Configuration YAML Reference¶

DAQIRI is configured through a YAML file or a NetworkConfig struct built in code. Either form defines memory regions, NIC interfaces, TX/RX queues, and flow rules, and is passed to daqiri_init() at startup. The struct form is useful for customers who want to interoperate with existing configuration code.

See examples/daqiri_bench_*.yaml for complete working examples.

OpenTelemetry metrics do not add YAML fields. Metrics-enabled builds use the same interface, queue, and flow names from the active configuration as metric labels, and applications are still responsible for configuring the OpenTelemetry SDK/exporter before running DAQIRI.

Common Configuration¶

These settings apply globally to both TX and RX:

version: Config version. Only 1 is valid currently.
type: integer
master_core: CPU core used to fork and join network threads. This core is not used for packet processing and can be bound to a non-isolated core. Should differ from isolated cores assigned to queues.
type: integer
stream_type: Packet I/O stream class.
type: string
values: raw, socket
engine: Optional implementation engine for the selected stream type. Omit this unless you need a specific implementation override. For stream_type: "raw" the default is dpdk; set engine: "ibverbs" to use the Multi-Packet (striding) Receive Queue engine on Mellanox/mlx5 NICs instead. RoCE configs infer ibverbs from roce:// endpoint URIs by default.
type: string
values: dpdk, socket, ibverbs
log_level: Engine log level.
type: string
values: trace, debug, info, warn (default), error, critical, off
loopback: Enable software loopback for testing without a physical link.
type: string
values: "" (disabled, default), "sw" (software loopback)
tx_meta_buffers: Metadata buffers for transmit. One buffer is used for each burst of packets.
type: integer
default: 256
rx_meta_buffers: Metadata buffers for receive. One buffer is used for each burst of packets.
type: integer
default: 256

Memory Regions¶

memory_regions: List of regions where packet buffers are stored. The number of regions and their kind determines the receive mode (CPU-only, header-data split, or batched GPU).

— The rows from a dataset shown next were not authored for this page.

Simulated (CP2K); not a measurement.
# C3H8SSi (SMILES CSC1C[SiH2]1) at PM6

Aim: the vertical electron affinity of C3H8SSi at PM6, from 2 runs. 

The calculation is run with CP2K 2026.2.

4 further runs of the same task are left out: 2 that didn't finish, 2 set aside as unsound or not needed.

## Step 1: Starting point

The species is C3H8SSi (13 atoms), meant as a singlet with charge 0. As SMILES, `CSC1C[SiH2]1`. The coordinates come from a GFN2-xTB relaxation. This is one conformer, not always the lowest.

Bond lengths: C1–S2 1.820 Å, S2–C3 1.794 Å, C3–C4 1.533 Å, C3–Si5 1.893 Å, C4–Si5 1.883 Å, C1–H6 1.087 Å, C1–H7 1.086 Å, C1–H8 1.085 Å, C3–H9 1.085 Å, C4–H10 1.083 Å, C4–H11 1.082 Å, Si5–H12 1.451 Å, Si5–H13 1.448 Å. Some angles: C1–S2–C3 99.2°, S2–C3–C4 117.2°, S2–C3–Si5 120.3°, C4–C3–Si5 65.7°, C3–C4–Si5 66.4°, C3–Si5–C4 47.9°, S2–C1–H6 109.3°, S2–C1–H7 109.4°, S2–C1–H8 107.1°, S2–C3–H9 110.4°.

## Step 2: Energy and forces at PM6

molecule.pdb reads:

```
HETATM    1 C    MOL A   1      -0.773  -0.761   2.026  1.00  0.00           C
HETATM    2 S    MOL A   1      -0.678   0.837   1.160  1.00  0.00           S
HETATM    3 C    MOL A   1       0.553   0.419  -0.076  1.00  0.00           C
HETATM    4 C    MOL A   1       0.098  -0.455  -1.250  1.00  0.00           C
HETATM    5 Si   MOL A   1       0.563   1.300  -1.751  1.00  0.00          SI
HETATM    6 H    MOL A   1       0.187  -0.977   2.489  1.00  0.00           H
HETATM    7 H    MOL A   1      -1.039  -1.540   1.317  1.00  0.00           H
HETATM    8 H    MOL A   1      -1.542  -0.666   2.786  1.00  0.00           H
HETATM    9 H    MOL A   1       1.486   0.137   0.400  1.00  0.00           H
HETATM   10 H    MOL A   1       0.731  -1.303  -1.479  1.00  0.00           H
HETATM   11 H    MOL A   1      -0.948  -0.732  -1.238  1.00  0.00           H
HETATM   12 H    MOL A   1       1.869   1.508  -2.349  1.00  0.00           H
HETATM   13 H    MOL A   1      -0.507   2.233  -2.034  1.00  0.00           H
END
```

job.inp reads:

name: Memory region name. Referenced by queue configurations.
type: string
kind: Memory type.
type: string
values:
- huge: CPU hugepages (recommended for CPU buffers)
- device: GPU VRAM (discrete GPUs only, requires GPUDirect via peermem or DMA-BUF)
- host_pinned: Pinned CPU pages allocated via cudaHostAlloc. Recommended on integrated GPUs (e.g. NVIDIA GB10 / DGX Spark), where the NIC cannot peer-DMA into device memory and CUDA reports DMA-BUF unsupported. On discrete-GPU systems, prefer device for high-throughput RX/TX paths.
- host: Regular CPU memory (not recommended)
affinity: GPU ID for device memory, or NUMA node ID for CPU memory.
type: integer
access: Memory access permissions.
type: list
values: local, rdma_read, rdma_write
num_bufs: Number of buffers in this region. Higher values give more processing headroom but consume more memory (GPU BAR1 for device). Too low risks dropped packets on RX or higher latency on TX. Rule of thumb: 3x-5x batch_size. For Raw Ethernet (stream_type: "raw"), num_bufs below 1.5x the NIC ring size deadlocks the worker; daqiri_init auto-bumps such MRs to 3x the ring (24576 with the default 8192) and logs a WARN.
type: integer
buf_size: Size of each buffer in bytes. Should match the expected packet size, or the segment size when using header-data split.
type: integer

Example: Header-Data Split¶

Two regions, a small CPU region for headers and a GPU region for payload:

memory_regions:
- name: "RX_CPU"
  kind: "huge"
  affinity: 0
  access:
    - local
  num_bufs: 51200
  buf_size: 64        # ETH+IP+UDP headers (~42 bytes, padded)
- name: "RX_GPU"
  kind: "device"
  affinity: 0
  access:
    - local
  num_bufs: 51200
  buf_size: 1000      # payload

Interfaces¶

interfaces: List of NIC interfaces to configure.

name: Interface name. Used to look up port IDs at runtime via get_port_id().
type: string
address: PCIe BDF address (from lspci) or Linux interface name for Raw Ethernet (stream_type: "raw"), or IP address for RoCE (stream_type: "socket" with a roce:// endpoint).
type: string

Socket and RDMA Endpoint Configuration¶

Socket-style streams use a socket_config block for endpoint role and addressing. Endpoint addresses are URI strings. Supported schemes are tcp://, udp://, and roce:// (rdma:// is still accepted as a legacy alias).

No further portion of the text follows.